Burbot/sturgeon hatchery off to stellar start

Quentin Dodd
April 18, 2016
By Quentin Dodd

The Twin Rivers Sturgeon and Burbot Hatchery (TRSBH), run by the Kootenai Tribe’s fish and wildlife department, is located at the intersection of the Kootenay and Moyie Rivers in Idaho.

      Shawn Young, the tribe’s fisheries and aquaculture program manager, said staff had been hoping to raise and put out approximately 125,000 young burbot – an optimistic target considering how challenging burbot are to raise. In the end, some 260,000 burbot fingerlings, plus a number of white sturgeon, were released.

      Encouraged by its success, the department has published two manuals to aid enhancement programs and assist commercial growers. One is for burbot breeders and the other for white sturgeon hatcheries.

      Asked about some of the challenges encountered with the burbot, Young told Hatchery International that the species is well recognized as being cannibalistic. That’s often the case for the larval stage, but burbot are very aggressive throughout their lives.

      Some turn on their fellow burbot while still in the pelagic larval stage, others won’t start feeding on their colleagues until they’re two years old, and still others at four years or later. Some demonstrate a preference for burbot rather than feed.

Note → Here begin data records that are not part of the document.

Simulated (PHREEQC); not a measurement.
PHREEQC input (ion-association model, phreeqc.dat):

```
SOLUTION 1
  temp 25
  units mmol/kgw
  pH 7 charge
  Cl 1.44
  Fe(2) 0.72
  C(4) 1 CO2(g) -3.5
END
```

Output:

       The hatchery fed its larval burbot rotifers and artemia as well as zooplankton, prior to switching them to a commercial diet from Skretting that had a higher content in fish oils and fish meal – as well as animal oils from zooplankton – than standard salmon and bass feeds.

      Young said the hatchery was designed and built to house more than 150 tanks of different sizes for the fish. The sturgeon “half” of the 10,688 sqm (35,000-sq-ft) building contains 78 tanks of varying sizes, including some 4.8m(16-ft) diameter units used for holding broodstock obtained from the wild.

      Those broodstock are held just temporarily in the hatchery until their milt and ova ripen and are ready to be taken and mixed to produce offspring. The fish, which are mostly quite old, are then returned to the Kootenai River, hopefully to continue producing usable eggs and sperm in the coming years.

      Young said the burbot “half” of the building, which also includes facilities for producing the rotifers, artemia and plankton for the fish, contains seventy tanks for the fish: thirty 1.2m (four-ft) diameter units, twenty-eight 1.8m (six-ft), and twelve at 3m (10-ft).

      Young also explained that the hatchery is almost completely flow-through. He said the operation has been running at a maximum flow of about 1,200 gallons a minute, depending on what was happening in the building.

      “Fortunately we have plenty of good, high-quality water,” he said. “Water quality and quantity have not been a consideration for us.” The three sources are the main Kootenai River surface water; the Moyie River; plus three wells for groundwater.